EXCLUSIVE: Aust Gov’t bans political comment on Twitter
RIP Freedom of Speech, Australia, 2013. A little known policy slips quietly under the radar in January 2012 as our friends at Twitter announce they will censor tweets, if a country’s government requests them to do so. A year later, Australia becomes the first modern democracy to identify, filter and ban free speech whilst not in a state of War.
In recent weeks, the censoring of tweets by Australian conservatives, or, indeed anyone who dares to either engage in political debate or offer opinion on the ruling Labor-Green alliance, has become so pervasive many have thought it was a bug with Twitter. You can read Twitter’s well hidden censorship policy here.
But now I can reveal that Twitter is actively censoring Australian tweets at the direct request of the government.
The evidence is in Twitter’s own censorship policy. Released to the press on 26 January, 2012, the company says:
Starting today, we give ourselves the ability to reactively withhold content from users in a specific country — while keeping it up in the rest of the world. We have also built in a way to communicate transparently to users when content is withheld, and why.

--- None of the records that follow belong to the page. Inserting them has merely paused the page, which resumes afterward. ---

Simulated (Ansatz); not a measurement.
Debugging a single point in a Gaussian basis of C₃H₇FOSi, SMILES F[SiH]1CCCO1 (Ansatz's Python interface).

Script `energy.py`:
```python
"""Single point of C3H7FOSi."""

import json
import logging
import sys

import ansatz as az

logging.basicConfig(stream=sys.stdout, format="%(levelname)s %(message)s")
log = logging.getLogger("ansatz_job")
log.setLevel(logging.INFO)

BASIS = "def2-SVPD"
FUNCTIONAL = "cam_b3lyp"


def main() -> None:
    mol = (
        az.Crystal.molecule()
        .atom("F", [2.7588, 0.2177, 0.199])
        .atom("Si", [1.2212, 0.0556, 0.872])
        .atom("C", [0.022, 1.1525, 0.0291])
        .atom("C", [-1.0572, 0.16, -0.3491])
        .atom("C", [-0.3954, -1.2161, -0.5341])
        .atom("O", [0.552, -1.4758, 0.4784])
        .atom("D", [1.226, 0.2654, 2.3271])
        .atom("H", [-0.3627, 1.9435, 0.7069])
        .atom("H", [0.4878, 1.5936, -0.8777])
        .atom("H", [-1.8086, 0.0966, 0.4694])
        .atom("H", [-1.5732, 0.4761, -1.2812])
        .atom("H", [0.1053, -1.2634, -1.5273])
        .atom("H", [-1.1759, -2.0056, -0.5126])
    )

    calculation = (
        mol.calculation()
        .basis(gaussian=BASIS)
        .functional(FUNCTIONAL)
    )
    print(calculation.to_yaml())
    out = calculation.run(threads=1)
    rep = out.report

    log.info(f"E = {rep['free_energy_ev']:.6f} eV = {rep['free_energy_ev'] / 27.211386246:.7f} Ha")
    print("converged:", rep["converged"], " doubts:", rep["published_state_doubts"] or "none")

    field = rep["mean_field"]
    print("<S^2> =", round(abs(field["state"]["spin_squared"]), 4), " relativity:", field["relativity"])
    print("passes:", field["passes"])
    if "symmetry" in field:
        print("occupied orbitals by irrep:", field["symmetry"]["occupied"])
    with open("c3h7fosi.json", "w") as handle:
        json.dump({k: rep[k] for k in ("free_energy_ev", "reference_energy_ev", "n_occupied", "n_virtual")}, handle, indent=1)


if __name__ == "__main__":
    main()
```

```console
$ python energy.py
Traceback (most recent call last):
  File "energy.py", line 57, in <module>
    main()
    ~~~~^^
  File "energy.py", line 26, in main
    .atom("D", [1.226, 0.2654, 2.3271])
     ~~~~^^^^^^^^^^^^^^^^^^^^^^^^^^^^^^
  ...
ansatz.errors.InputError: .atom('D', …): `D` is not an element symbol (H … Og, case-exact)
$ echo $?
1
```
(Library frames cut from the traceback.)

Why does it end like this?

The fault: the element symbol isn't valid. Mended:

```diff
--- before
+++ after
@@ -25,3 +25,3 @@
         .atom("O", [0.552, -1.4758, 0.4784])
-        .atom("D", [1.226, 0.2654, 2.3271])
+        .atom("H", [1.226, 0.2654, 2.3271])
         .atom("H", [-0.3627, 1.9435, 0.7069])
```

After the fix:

This was followed up, extensively, in on-line marketing specialist site MarketingLand (read the article) and tech guru site Gizmodo (read the article), but received very little main stream media play. Most probably because the limited imagination of journalists would not allow them to envision such a thing happening in industrialized democracies.
Australia, it turns out, has turned its back on the rest of the first world, deciding to embrace the culture of its banana republic regional neighbours, such as Fiji and Mobutu of the Congo.
Since I originally suffered suspension and the threat of being terminated by Twitter for asking a simple, open, non-abusive question of the Greens political party (read the story), literally dozens of others have come forward to tell of how they too have been suspended.
More common, now, is active “filtering” of content: where certain terms or certain tweets sent to certain people are banned from the Australian public.
And herein lies the definitive proof that the Australian Labor-Greens Government has requested this censorship.
The content is only blocked from Australian sites, and can be seen when viewing Twitter from the US or anywhere else in the world. This is exactly in line with Twitter’s publicized policy.
What is NOT in sync with this policy is that in the Australian context, the promised notifications to both the user and Chilling Effects (an independent copyright monitoring agency) is not being undertaken. Most, if not all, infringement in western countries relates to copyright infringements.
Not so in Australia. Here, the local Twitter representative (Mike Brown) and someone yet to be identified in the Australian Labor Government has been invoking political censorship.
The ramifications of this are beyond imagining. Literally.
Firstly, it reveals that an Australian Government has taken it upon itself to censor political commentary on a free and open platform. It has done this without informing the public, and, due to the fact Australian’s are not seeing the censorship notification, in contravention of Twitter’s own policy.
Secondly, it indicates that this is in breach of the rigid Australian privacy act and, possibly, the Wire Services & Carriage and also the Personal Surveillance laws which forbid eavesdropping or manipulation of a carriage service, even a private one, without a court order. Many recent court cases in Australia have enforced that the Internet, Intranets and Extranets are maintained under this law.
Thirdly, and most importantly, it is the manipulation of commentary and opinion with the express intent of identifying and neutralizing dissenting voices.
The same techniques used in Stalinist Soviet Russia, Nazi Germany and the dreaded Stasi.
Such a flagrant violation of basic human rights contravenes numerous United Nations conventions, and every known convention of the Australian one.
I fully expect that in the next few days or weeks, an Australian Federal Police officer will be knocking on my door, possibly to take me away for daring to speak against the Government.
This is not my country. This is no longer a country I even recognize. I wish it were not so, but the facts are evident.
Freedom has died in this country: it died not on the battlefields of the Somme or the muddy trenches of Villers-Bretonneux, nor on the desert sands of El Alamein, or in Auschwitz. Not in Pol Pot’s killing fields, or in the jungle of Long Tan, or the wind swept plains of Chosin.
No, our freedom was assassinated, quietly and ruthlessly, by a seedy Labor Party hack in the air conditioned confines of a Canberra office.
And the blood of those Australian that died on muddy, bloody, distant battlefields to keep all of us free today stains the hands of those faceless, gutless assassins.